T.I.C. wholeheartedly supports any viable due diligence scheme capable of meeting the comprehensive requirements of both the tantalum industry and its customers
LASNE, BRUSSELS, BELGIUM, May 18, 2022 /EINPresswire.com/ — A recent report Global Witness focused on shortcomings in the ITSCI due diligence programme. The T.I.C. maintains that there are no perfect schemes, due diligence or otherwise, and only with time, self-scrutiny and best practices’ development are opportunities for improvement identified and implemented. The fact that a report may find instances where bad-actors found their way around the system does not negate the significant positive impacts that the ITSCI scheme has made on the lives of artisanal miners; or the fact that it remains the best available programme, as determined member usage, for assisting those who want to comply with the OECD Guidance. These points were not sufficiently highlighted in the report.
In the report, Global Witness also suggests that the ITSCI scheme has facilitated both the smuggling of DRC mineral resources through Rwanda, during the early days of the scheme, as well as the smuggling of DRC material within the Congo from non-certified mines to certified mines, as of late. The report unfortunately fails to point out that such a rigorous programme brings an increased risk of smuggling due to the fact that qualified material is much more valuable than unqualified. To negate the positive effort and outcomes of that effort was a serious oversight, and to impugn the original intent was unprofessional, unnecessary and inflammatory. The T.I.C. vehemently denies any nefarious intent, on its part, in support of the early development and implementation of the ITSCI scheme.
With regards to competitive schemes, the T.I.C. wholeheartedly supports any viable due diligence scheme capable of meeting the comprehensive requirements of both the tantalum industry and its customers. The T.I.C. believes fair competitive practices benefit all stakeholders in the supply chain, and fully supports users’ freedom to select the scheme they feel best meets their needs, free of coercion of any kind. The T.I.C. also notes that the tantalum industry has been at the forefront of adopting and implementing independent auditing for provenance certification to ensure the integrity of supply. The T.I.C. also finds it strangely convenient that while many unnamed “industry experts” were contacted in the preparation of this report, its President, Dr Daniel Persico, was not similarly contacted. We will continue to review the report and address individual issues as necessary.
About the Tantalum-Niobium International Study Center (T.I.C.)

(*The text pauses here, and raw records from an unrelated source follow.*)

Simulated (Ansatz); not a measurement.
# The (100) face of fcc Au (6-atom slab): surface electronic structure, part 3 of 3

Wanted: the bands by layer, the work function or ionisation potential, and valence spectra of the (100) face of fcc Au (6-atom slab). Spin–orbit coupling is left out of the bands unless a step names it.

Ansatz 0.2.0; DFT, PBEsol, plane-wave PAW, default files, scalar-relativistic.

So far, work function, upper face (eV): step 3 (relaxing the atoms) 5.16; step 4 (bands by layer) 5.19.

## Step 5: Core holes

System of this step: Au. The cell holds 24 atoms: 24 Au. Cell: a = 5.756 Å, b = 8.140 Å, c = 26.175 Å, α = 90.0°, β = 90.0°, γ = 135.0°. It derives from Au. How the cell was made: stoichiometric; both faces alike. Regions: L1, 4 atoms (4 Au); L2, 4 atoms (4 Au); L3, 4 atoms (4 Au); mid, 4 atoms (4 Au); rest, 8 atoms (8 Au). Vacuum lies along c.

Since its inception, the Tantalum-Niobium International Study Center (T.I.C. or the Association) has grown and developed to encompass the changing nature of the tantalum and niobium industries and will continue in the same spirit in facing future challenges. After initially focusing on just tantalum, in 1986 niobium joined the association and today our membership represents every aspect of the global tantalum and niobium industries.
An international, non-profit association founded in 1974 under Belgian law.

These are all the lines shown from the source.